Analytical Solutions of Open String Field Theory

TL;DR

This paper reviews analytical solutions in open string field theory, focusing on Schnabl's tachyon vacuum solution, its representations, proofs of Sen's conjectures, and extensions to superstring theories.

Contribution

It provides a comprehensive survey of analytical solutions in open string field theory, including geometric, algebraic, and oscillator representations, and discusses their extensions to superstring theories.

Findings

Analytical proofs of Sen's conjectures for the tachyon vacuum.

Various representations of the tachyon vacuum solution.

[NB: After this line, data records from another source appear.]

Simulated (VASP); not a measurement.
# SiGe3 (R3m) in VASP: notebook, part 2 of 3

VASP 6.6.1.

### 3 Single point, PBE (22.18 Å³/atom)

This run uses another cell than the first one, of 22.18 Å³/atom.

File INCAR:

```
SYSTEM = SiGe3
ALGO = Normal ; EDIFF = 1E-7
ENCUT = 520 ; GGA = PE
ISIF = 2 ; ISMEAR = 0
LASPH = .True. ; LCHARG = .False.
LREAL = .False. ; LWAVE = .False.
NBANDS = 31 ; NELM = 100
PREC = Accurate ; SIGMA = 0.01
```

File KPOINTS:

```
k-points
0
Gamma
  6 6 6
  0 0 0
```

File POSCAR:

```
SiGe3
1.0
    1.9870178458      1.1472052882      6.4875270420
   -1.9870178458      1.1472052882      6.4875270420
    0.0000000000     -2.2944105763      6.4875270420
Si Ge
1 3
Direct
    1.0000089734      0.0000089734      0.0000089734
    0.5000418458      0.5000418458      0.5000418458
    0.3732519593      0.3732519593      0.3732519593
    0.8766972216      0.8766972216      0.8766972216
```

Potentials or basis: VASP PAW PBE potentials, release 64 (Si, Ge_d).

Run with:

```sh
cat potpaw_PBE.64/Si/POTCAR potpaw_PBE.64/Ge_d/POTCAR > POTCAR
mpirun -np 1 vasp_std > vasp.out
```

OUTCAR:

Extension of solutions to superstring field theory without tachyons.

Abstract

In this work we review Schnabl's construction of the tachyon vacuum solution to bosonic covariant open string field theory and the results that followed. We survey the state of the art of string field theory research preceding this construction focusing on Sen's conjectures and the results obtained using level truncation methods. The tachyon vacuum solution can be described in various ways. We describe its geometric representation using wedge states, its formal algebraic representation as a pure-gauge solution and its oscillator representation. We also describe the analytical proofs of some of Sen's conjectures for this solution. The tools used in the context of the vacuum solution can be adapted to the construction of other solutions, namely various marginal deformations. We present some of the approaches used in the construction of these solutions. The generalization of these ideas to open superstring field theory is explained in detail. We start from the exposition of the problems one faces in the construction of superstring field theory. We then present the cubic and the non-polynomial versions of superstring field theory and discuss a proposal suggesting their classical equivalence. Finally, the bosonic solutions are generalized to this case. In particular, we focus on the (somewhat surprising) generalization of the tachyon solution to the case of a theory with no tachyons.